Cleaning up old queries, DAG information, and reports data

The DAS Postgres database stores all the queries that you run from the DAS UI or beeline, and all the data that is used to generate the DAG information and reports. Over a period of time, this can grow in size. To optimize the available capacity, DAS has a cleanup mechanism that, by default, purges all the queries and DAG information older than 30 days and purges old reports after 365 days. However, you can customize the cleanup frequency from Cloudera Manager.

To customize the cleanup intervals:
  1. Sign in to Cloudera Manager as an Administrator.
  2. Go to Clusters > Data Analytics Studio service > Configuration and search eventprocessor_extra.properties.
    The Data Analytics Studio Eventprocessor Advanced Configuration Snippet (Safety Valve) for conf/props/eventprocessor_extra.properties field is displayed and is used to set or override properties for DAS in the form of key value pairs.

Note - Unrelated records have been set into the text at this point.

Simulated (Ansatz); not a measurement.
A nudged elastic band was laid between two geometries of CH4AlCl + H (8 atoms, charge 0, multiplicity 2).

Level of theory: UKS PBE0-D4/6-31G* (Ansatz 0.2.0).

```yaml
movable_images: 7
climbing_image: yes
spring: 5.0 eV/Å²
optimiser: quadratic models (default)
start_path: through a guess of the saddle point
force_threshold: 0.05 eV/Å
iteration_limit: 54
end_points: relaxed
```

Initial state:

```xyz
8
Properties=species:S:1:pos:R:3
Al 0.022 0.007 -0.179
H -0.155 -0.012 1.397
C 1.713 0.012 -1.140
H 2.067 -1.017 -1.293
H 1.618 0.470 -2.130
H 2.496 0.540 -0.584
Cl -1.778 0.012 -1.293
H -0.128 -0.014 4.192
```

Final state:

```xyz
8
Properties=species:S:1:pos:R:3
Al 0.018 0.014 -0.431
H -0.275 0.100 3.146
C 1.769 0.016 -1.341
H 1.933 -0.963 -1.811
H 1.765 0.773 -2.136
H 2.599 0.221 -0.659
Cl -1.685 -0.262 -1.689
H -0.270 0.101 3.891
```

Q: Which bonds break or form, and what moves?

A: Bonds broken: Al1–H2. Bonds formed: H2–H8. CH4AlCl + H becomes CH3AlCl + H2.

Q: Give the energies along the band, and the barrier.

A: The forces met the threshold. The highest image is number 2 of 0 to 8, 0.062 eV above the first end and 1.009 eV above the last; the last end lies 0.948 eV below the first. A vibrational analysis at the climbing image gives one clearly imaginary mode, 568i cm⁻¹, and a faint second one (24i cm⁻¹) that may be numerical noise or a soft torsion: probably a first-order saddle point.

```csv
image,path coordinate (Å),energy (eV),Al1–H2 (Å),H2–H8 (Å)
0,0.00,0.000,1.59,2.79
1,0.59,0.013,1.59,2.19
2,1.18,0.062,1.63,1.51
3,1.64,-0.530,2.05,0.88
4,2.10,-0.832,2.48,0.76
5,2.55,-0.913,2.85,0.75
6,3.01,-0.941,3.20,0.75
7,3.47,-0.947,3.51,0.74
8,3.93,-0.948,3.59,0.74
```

  3. Add the cleanup.query-info.interval, cleanup.report-info.interval, and cleanup.cron.expression configurations in the event-processing section as shown in the following example:
    event-processing= {
            hive.hook.proto.base-directory= "{{data_analytics_studio_event_processor_hive_base_dir}}",
            tez.history.logging.proto-base-dir= "{{data_analytics_studio_event_processor_tez_base_dir}}",
            meta.info.sync.service.delay.millis= 5000,
            actor.initialization.delay.millis= 20000,
            close.folder.delay.millis= 600000,
            reread.event.max.retries= -1,
            reporting.scheduler.initial.delay.millis= 30000,
            reporting.scheduler.interval.delay.millis= 300000,
            reporting.scheduler.weekly.initial.delay.millis= 60000,
            reporting.scheduler.weekly.interval.delay.millis= 600000,
            reporting.scheduler.monthly.initial.delay.millis= 90000,
            reporting.scheduler.monthly.interval.delay.millis= 900000,
            reporting.scheduler.quarterly.initial.delay.millis= 120000,
            reporting.scheduler.quarterly.interval.delay.millis= 1200000,
            cleanup.query-info.interval= 2592000,
            cleanup.report-info.interval= 31536000,
            cleanup.cron.expression= "0 0 2 * * ?"
      },
    In this example, the query data will be cleaned up after 2592000 seconds (which is equal to 30 days), the report data will be cleaned up after 31536000 seconds (which is equal to 365 days), and the cleanup jobs will be triggered to run at 02:00:00 hours (or 2 AM), as per the server timezone.
  4. Click Save Changes.
  5. Restart the DAS service.